Eposode 147: Functions

Comic Transcript

Panel 1.
Kodu: Once you have your start point and have initialized your variables, you enter the source code for what you want the program to do.
Laby: Kodu, you think you are so smart! What about functions to break up the code?

Panel 2.
Baltie: They are smaller sections of computer instructions, aren’t they?
Kodu: Hey, I am the one explaining computer programming…

Panel 3.
Kodu: Functions are separated chunks of computer code that are written in such a way that they can be used again without repeating the code.
Ludd: Programming doesn’t sound hard.

Panel 4.
Alkina: It isn’t, once you learn the rules of the programming language. And programming languages share many similarities that allow a programmer who understands one language to understand another even if they cannot write complete programs in it.

Panel 5.
Laby: Alkina, how much longer for Epo to fix the navigation system?

What does it mean?

Source code – the set of computer instructions that makes up computer programs.

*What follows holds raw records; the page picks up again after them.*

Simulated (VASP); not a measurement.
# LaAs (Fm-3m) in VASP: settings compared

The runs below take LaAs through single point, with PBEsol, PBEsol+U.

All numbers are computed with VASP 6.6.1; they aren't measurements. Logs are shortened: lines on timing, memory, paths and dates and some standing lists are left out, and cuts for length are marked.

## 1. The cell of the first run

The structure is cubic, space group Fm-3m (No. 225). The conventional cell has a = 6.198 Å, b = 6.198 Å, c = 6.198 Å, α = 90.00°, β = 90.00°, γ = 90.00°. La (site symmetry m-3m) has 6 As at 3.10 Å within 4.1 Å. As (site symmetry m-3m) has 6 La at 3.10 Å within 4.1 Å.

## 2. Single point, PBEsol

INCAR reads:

(Computer) Function – small sections of computer instructions that perform a particular task. Source code is broken up into functions so that programs can easily use the same code over and over without having to enter that code into the program many times.

Programming language – Just as there are many human languages, computers also have many different languages, and each language has its own rules that a computer programmer must know and understand in order to write programs in that language.

In human speak please!

A complex computer program may be able to do many things, and it usually jumps between them. For example, a calculator program may need to add numbers given to it by the user in one instance, and multiply them in another. It needs to be able to repeat these operations without the user having to restart the program. That is what makes functions so useful. The program can take two number inputs and an operation from the user and pass them to another function that either multiplies or adds them depending on the operation chosen by the user. The next episode of Epo’s Chronicles will show an example of what this might look like in computer code.